When children decide on a career path, they’re typically not taken seriously; if they were, we would have more astronauts and firemen than we’d know what to do with. But not only has Brooke Williamson never wavered from her chosen childhood profession, she has also experienced massive success in pursuit of it. Brooke began her career as a teacher’s assistant at the Epicurean Institute of Los Angeles, then continued her education at the age of 18 working as a pastry assistant at Fenix at the Argyle Hotel.

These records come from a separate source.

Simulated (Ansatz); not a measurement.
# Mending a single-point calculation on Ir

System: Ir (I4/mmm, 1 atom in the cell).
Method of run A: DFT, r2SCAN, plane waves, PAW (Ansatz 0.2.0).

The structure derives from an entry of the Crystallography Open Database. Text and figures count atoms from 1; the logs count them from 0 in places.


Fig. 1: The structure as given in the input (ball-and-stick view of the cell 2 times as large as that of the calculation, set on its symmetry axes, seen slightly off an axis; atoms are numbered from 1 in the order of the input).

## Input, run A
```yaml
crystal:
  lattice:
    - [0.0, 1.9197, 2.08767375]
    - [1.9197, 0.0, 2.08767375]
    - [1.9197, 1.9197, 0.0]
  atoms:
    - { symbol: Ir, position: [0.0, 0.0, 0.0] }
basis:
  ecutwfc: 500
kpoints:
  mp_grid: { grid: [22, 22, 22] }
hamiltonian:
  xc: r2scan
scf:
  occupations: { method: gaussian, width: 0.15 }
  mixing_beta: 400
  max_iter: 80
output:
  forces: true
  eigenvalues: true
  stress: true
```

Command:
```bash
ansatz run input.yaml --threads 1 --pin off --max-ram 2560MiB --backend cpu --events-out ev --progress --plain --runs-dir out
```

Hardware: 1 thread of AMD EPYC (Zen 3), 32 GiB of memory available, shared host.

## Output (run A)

Following a stint at Michael’s in Santa Monica, Brooke moved to the East Coast to work with another of our top-rated chefs, Daniel Boulud, at his eponymous restaurant in New York as an intern. Returning to L.A., Brooke was named executive chef at Boxer, then at Zax in Brentwood; it was during this time that she began to receive the critical acclaim she deserved, including nods from the Los Angeles Times and Forbes as a chef to watch. Brooke was also invited to cook at the James Beard house (the youngest female chef ever to receive such an invite), and she parlayed her success into multiple properties: Amuse Café and Beechwood in Venice, Hudson House, and The Tripel in Playa Del Rey.
Brooke was the runner-up on season 10 of “Top Chef,” and she was featured on MTV’s first food-related series “House of Food.”
Specialties & Resources
Brooke has embraced the California ethos of using locally-sourced and seasonal ingredients in her dishes, and her restaurants have seen a sustained run of critical and commercial acclaim as a result. At her most recent endeavor, The Tripel, Brooke has embraced a Modern American style of cooking.
Offerings at The Tripel include chicken sausage with seeded mustard; shaved prosciutto di parma; grilled shrimp chimichurri; sweet potato tots with horseradish honey mustard and spiced aioli; balsamic-marinated onion rings; lamb burger with honey-yogurt harissa sauce, cucumber salad and shaved red onion; turkey pastrami melt with cambozola blue-brie, house pickled and stout mustard; croquet madame with gruyere, black-forest ham and fried egg; the “Tripel Burger” (duck confit, pork & aged beef with truffle pecorino, arugula, and house apricot jam); squid-ink spaghetti with ground shrimp, lemon, chili oil and bottarga; black rice paella with duck, chicken, clams, snail, corn, peppers, serrano aioli and English peas; braised pork cheeks with roasted peewee potatoes, snap peas and “other spring things”; steamed mussels & clams in a serrano-pesto broth with cashews & grilled country bread; chicken waterzooi with heirloom carrots, leeks, kale, potato latke, fenugreek and gremolata; sweet carrot farro with sweet & sour eggplant, truffle pecorino, kale and leeks; and heirloom carrot salad with pea tendrils, crispy sunchokes, mozzarella pearls and green goddess dressing.